The Environmental Protection Agency's proposal that global warming endangers public health and welfare cleared the White House's review process earlier this week. Carbon-emitting industries have long feared the day when they'd finally be held accountable for their release of heat-trapping gases, and now they're especially spooked.

Bill Kovacs, vice president of environment, technology and regulatory affairs for the U.S. Chamber of Commerce, worries about the regulation of businesses and projects set to receive stimulus funds, and he's concerned that they will be tangled up by EPA reviews if the endangerment proposal flies. James Hackett, CEO of major oil company Anadarko, said recently in an interview, "The histrionic and maniacal focus on carbon dioxide is intellectually repugnant" and would take "the economy into a tailspin" where we'd end up "the world's cleanest third world country" -- which, I guess, could be worse for our health than living in the world's dirtiest first world country.

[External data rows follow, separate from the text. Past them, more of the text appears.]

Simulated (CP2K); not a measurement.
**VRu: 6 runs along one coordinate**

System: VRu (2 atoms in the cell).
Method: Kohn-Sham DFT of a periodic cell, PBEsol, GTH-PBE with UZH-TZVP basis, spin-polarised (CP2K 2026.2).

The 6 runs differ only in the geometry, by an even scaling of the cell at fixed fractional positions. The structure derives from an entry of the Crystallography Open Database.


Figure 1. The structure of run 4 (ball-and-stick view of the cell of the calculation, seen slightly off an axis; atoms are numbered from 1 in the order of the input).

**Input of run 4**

Lisa Jackson, EPA chief administrator, will reportedly sign off on the proposal this week before sending it off for a 60-day public comment period and two public hearings. In an interview with TAP at her EPA office last month, Jackson anticipated that the industries would begin to bellyache. But if industries are truly worried that the regulation hammers will start pounding, said Jackson, their paranoia is unfounded ... at least for now. Jackson stated:

It will be a looong road to this future, but some are trying to portray it as "EPA is going to regulate tomorrow," or my favorite one is "EPA is going to regulate so now we can't do stimulus work." ... The process of carbon regulation, if it were gonna happen, will probably take years. The regulatory process of EPA is not a quick one. And so I don't know how one spins a potential finding of endangerment into "we're not going to be able to get stimulus projects done."

Kovacs, of course, is leaving out that most federal projects are already subject to environmental review through the National Environmental Protection Act (NEPA). That Hackett fails to focus on carbon dioxide, and the potential revenue he could draw if a cap-and-trade policy is enacted by Congress, is a repugnance itself. But whether from Congress or EPA, carbon regulations are most certainly coming, albeit later than sooner, so business leaders would be best served to start confronting their fears now.